The Orchestra and Chorus of the Silesian Philharmonic in Katowice will pay tribute to the founder of Wratislavia Cantans, Andrzej Markowski. The artist, born in 1924, was a preeminent Polish conductor of the 20th century and a tireless promoter of Polish music around the world. One of the composers whose works he premiered was Henryk Mikołaj Górecki, hailing from Silesia. His works feature in the programme of the concert dedicated to Markowski, and a new work by Mikołaj Piotr Górecki – Henryk’s son – entitled 1944 will be premiered.
Ad Matrem, composed in 1971, was a breakthrough in the work of Henryk Mikołaj Górecki. The composer turned to sacred themes, which have since become a permanent feature of his works. In the 1970s, he maintained the creative strategy, begun in the previous decade, of simplifying his musical style. Paradoxically, the compositions written at that time gained a monumental character, and the author eagerly used oratorio and cantata forms. The text in Ad Matrem is taken from the Latin sequence Stabat Mater. The musical language is characterised, on the one hand, by extremely sharp dynamic contrasts, and on the other hand, by lyricism, which was at one time compared to the style of Stanisław Moniuszko. The work was premiered in 1972 by the Warsaw Philharmonic Orchestra and Chorus, conducted by Andrzej Markowski. Górecki’s religious work also includes Totus Tuus – one of his most popular works, written in 1987 for a cappella choir on the occasion of the third visit of Pope John Paul II to Poland. The text layer combines the words of the titular papal motto with a work by the poet Maria Bogusławska. While listening, a sense of simplicity and clarity prevails.

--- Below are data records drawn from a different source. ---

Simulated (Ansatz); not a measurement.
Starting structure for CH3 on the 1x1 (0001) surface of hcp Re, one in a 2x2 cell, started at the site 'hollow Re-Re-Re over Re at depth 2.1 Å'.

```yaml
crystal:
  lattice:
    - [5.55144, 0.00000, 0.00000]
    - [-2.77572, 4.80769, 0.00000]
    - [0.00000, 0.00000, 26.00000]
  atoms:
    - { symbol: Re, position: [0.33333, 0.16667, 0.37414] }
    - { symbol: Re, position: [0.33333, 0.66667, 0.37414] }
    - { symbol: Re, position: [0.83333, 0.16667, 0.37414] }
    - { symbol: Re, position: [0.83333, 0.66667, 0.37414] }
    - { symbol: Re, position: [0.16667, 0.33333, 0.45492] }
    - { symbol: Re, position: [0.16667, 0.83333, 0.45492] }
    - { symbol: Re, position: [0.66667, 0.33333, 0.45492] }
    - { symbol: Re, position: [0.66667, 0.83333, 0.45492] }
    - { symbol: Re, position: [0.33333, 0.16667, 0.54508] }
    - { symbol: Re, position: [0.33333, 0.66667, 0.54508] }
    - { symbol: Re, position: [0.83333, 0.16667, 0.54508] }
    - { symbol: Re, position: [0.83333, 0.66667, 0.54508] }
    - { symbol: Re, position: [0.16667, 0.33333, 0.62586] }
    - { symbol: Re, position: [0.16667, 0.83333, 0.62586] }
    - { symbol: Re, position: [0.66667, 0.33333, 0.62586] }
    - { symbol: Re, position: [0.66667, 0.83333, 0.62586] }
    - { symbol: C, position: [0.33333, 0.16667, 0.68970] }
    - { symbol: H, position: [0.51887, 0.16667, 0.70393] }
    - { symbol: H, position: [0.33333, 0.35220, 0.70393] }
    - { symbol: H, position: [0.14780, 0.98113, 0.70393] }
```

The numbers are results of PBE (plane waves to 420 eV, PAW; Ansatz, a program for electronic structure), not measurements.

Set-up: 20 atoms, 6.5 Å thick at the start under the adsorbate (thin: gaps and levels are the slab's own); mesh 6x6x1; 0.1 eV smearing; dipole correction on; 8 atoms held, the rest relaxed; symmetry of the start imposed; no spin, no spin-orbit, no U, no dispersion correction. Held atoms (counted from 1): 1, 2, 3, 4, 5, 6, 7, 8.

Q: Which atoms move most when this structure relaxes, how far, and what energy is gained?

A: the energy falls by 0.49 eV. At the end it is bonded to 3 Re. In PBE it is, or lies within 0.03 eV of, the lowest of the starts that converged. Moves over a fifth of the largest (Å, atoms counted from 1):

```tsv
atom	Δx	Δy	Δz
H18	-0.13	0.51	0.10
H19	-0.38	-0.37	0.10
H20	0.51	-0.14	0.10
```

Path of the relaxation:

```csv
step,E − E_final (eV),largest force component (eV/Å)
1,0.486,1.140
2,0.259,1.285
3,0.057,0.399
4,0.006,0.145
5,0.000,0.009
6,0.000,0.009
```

Like Ad Matrem, the two-movement Symphony No. 2 “Copernicus” was performed for the first time under the baton of Andrzej Markowski. It was commissioned by the Kościuszko Foundation on the occasion of Nicolaus Copernicus’ 500th birth anniversary. The appeal of the work is brought to a maximum – the dynamics and articulation are very expressive. “The first movement can be interpreted as a drama of creation: the struggle and constant clash of elements, also as a constant play between ‘darkness’ and ‘light’,” wrote Bohdan Pociej. The second movement brings contemplative silence, and here, in the final chorale, Górecki includes a quote from De revolutionibus orbium coelestium: “And what is more beautiful than the sky, which embraces everything that is beautiful?”
The concert will end with the world premiere of Mikołaj Piotr Górecki’s piece 1944, dedicated to Andrzej Markowski on the centenary of his birth. The year written in the title is an obvious reference to the Warsaw Uprising, in which Markowski took part as a soldier of the Home Army. Before the outbreak of the uprising, he played at the U Aktorek [Actresses’] cafe in Warsaw, and also wrote songs that lifted the spirits of Poles in the occupied homeland. A fragment of one of these pieces is quoted in the finale of the 1944.